LONDON (AP) _ Mstislav Rostropovich, the Soviet-born cellist, and flutist James Galway will join other leading musicians in a charity concert tonight for victims of the Armenian earthquake.

The concert will be televised in six countries, including the Soviet Union, and broadcast live to an estimated 25 million listeners by the British Broadcasting Corp.'s World Service, according to a sponsor, The Times newspaper, and the BBC.

Prince Charles, heir to the British throne, and his wife Princess Diana were expected to be among the 2,000 specators at the sold-out Barbican Hall.

Organized by the British Association of Concert Agents, the concert is part of a ''Musicians for Armenia'' appeal, which expects to raise $452,000 from the concert, from donors, including 450 musicians worldwide, and from the film and recording rights to the concert.

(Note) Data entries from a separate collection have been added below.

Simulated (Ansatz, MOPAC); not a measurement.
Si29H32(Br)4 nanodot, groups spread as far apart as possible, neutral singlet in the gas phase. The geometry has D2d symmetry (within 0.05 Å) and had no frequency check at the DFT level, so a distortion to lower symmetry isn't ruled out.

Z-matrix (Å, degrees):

Conductor Andre Previn, who will lead the English Chamber Orchestra at the concert, said at a rehearsal this afternoon that it was ''amazing'' that the musicians had been free. ''In our business everyone's booked up for the next two or three yers,'' he said. ''It was just good fortune that everyone could make it at such short notice.''

Rostropovich, who gave his first solo concert in Britain in nearly two decades on Friday also in aid of Armenia, will play Villa-Lobos' Bachianas Brasileiras No. 1. He will also play the piano in accompanying his Soviet-born wife, soprano Galina Vishnevskaya, in songs by Tchaikovsky. Rostropovich is of Armenian descent but an American citizen.

The program will include Galway playing Dubussy's Syrinx and Previn conducting the English Chamber Orchestra in Beethovan's Coriolan Overture.

Soviet pianist Andrei Gavrilov, whose family in Armenia escaped injury in last week's quake, will play Mozart and Chopin.

The musicians will also include violist Yuri Bashmet, pianist Barry Douglas and violinist Cho-Liang Lin.

Everyone connected with the event, from program printers to Barbican staff and the musicians, donated their services.

The income plus the entire cost of the tickets, except tax, was to go to the British Red Cross Armenian Earthquake Appeal fund.

Tickets ranged in price from $18 to $45.

The Times reported that the concert was to be televised in Spain, the Netherlands, Ireland, Australia, Belgium and the Soviet Union.